Lunch at Taste Sussex
With several international restaurant chains lining its boardwalk, the Marina has historically been at odds with Brighton & Hove’s reputation as a champion for local food.
But all of that may have just changed.
Taste Sussex is a new collaboration between local chef Phil Bartley (The Great British Charcuterie Co, Hove Place) and businessman Steve Pineau (L’Atelier du Vin). Former partners at North Road’s French bistro Grow40, the established duo have once again joined forces – this time bringing their culinary prowess to the Marina.

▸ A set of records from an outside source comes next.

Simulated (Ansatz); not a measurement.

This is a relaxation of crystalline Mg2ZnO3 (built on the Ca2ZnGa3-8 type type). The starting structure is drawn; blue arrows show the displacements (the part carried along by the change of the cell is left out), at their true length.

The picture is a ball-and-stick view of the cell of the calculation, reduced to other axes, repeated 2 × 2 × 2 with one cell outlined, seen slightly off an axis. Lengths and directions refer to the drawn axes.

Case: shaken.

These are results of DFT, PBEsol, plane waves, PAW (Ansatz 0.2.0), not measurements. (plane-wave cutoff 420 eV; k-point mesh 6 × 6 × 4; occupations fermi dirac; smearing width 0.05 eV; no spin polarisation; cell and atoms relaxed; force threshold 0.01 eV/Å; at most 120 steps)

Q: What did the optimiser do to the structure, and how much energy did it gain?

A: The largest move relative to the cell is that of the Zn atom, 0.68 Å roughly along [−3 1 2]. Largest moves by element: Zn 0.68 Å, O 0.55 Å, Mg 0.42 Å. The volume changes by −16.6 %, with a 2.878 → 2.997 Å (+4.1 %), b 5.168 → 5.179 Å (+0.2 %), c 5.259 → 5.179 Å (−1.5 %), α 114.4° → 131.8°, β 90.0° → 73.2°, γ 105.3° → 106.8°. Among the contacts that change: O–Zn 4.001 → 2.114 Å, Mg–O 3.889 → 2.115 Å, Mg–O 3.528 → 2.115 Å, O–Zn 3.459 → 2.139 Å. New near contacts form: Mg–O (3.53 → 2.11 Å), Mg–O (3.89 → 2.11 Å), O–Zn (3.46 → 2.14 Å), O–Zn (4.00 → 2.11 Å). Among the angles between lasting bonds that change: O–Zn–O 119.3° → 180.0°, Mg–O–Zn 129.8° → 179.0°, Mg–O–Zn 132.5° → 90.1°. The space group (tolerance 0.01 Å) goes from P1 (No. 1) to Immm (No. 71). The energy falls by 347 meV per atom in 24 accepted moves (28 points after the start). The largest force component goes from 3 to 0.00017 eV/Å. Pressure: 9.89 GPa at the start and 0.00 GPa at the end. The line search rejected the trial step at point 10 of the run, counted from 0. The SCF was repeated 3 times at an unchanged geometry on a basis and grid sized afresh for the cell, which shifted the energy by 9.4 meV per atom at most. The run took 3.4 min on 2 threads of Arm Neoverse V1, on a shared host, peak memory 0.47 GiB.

The restaurant is set in the former home of Frankie & Benny’s and offers casual, all-day dining for families and diners, boasting more than 100 covers across plush, scarlet-hued leather banquettes and booths. With a playful nod towards larger chain restaurants, Taste Sussex keeps its culinary offerings consistent with Marina’s signature easygoing style (think burgers, hot sandwiches, focaccias and chips). However, the restaurant goes the extra mile by adding a local twist, with Bartley making a point to work with local farms, producers and vineyards.
As a result, the menus herald local farms and ingredients, reading like a contact list of great suppliers and small businesses based from Chichester to Hastings. On the drinks menu, Hepworth Brewery – which blends barley from West Sussex’s Goodwood Estate with Bodiam hops – boasts a generous selection that combines blonde, IPA and low-alcohol options. Lewes’ Bedlam Brewery and locally-loved Harveys also make appearances, while other beverage options come courtesy of successful local brands such as Bird & Blend (tea), Folkington’s (fizzy drinks), and Gelato Gusto’s rich, thick shakes (but, more on that later).
Sussex halloumi and cheddar, salad from Nutbourne and Fletching Little Nurseries, and potatoes from the Sussex-Kent border accompany the bounty of sandwich remixes on the menu – offering plenty to suit a variety of preferences.
Regretfully eschewing the tater tots (which have an entire section of the menu dedicated to them), we opted to start our meal with a nod towards the co-owners charcuterie shop, sharing a board of cured meats (£6.95) between two. Supplied by Hove’s Rebels charcuterie, the board combines a selection of sourdough and soft, sweet brioche, with a generous helping of smoked salami, cured ham, chorizo – and a ramekin of piquant piccalilli – enticing our tastebuds to come back for more with each mouthful.
For our mains, we thought it criminal if we didn’t try at least one of Taste Sussex’s sandwiches, and the treacle-cured bacon, brie, berry jam and baby gem (£9.95) caught our attention immediately. Served with triple-cooked chips on the side, it’s a very easy crowdpleaser.
Tempted by something a bit different, we also ordered the squash and onion tagine, served with giant couscous, apricot and a summer herb salad (£12.95). A beautiful blend of delicate spices elevated by the sweetness of the apricot, this dish was enough to make our tastebuds sing, with the squash cooked just enough to still deliver an audible, satisfying crunch. Taste Sussex have found an excellent balance of spice within this dish, which produced light perspiration on my forehead without any real discomfort.
Ever gluttons for indulgence, we washed our meals down with a white Kinder Bueno milkshake (£4.95), made with ice cream from Gelato Gusto, which left us suitably stuffed without the need for dessert.
A true champion of the fruits of hard-working businesses across Sussex, Taste Sussex is an excellent and much-needed addition to the area that has seen several businesses close up shop over the last year. Its wide selection of high-quality, yet uncomplicated dishes make an ideal dining choice for those wanting to try something a bit different – whether you’re feeding the family after an afternoon at the cinema or fuelling a stroll along the undercliff.